Adults at Work

"This book was written for me. I need to get a copy!" "I've been waiting for a book like this!"

"Wish I could have gotten this advice years ago."

That's what we've heard from individuals who've read Rebels at Work, at least those individuals who aren't managers in large organizations.

From the managers, at least some of them, the reaction is a bit more....muted, shall we say.

"Why would I want my employees to make my life even more difficult?"

"Are you suggesting that my employees are always right?"

"The last thing I want to do is to encourage dissent in the workplace!"

And we wonder why why we have a crisis of Employee Engagement in the workplace. Although we suspect the problem is not that employees aren't engaged in their work--at least in the beginning. All of the new entrants into the labor force we meet--mostly those frisky Millennials--are super excited to start contributing.

And yet somehow they become DISENGAGED.

Employee Engagement implies that the attitudes of the workers are the issue.

Employee DISENGAGEMENT may be more to the point. Something leads them to reassess their commitment and disconnect from their jobs. And one of the main causes of disengagement is the sense they get from their organizations that their views and contributions are not respected.

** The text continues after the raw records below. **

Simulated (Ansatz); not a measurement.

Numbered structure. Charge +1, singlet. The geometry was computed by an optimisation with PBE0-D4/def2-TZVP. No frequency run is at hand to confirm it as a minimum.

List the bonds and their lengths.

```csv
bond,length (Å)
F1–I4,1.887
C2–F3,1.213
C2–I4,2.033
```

Note that I didn't directly blame managers. Sure, they're part of the organization, but I suspect there's something deeper at play. In a nifty piece in Fast Company more than a year ago leadership consultant Michael Chayes argued that the scientific management principles that emerged at the start of the last century bear much of the blame. As a result of these principles:

Managers became the “adults,” planning for and directing the more “child-like” workers, who lacked the capacity to manage their own work lives. The resulting culture of business promoted high productivity, but at the expense of workers who became little more than “cogs in the system."

Rebels at Work is the book for those who believe we can all be Adults at Work. It's not anti-management. It's pro-humans.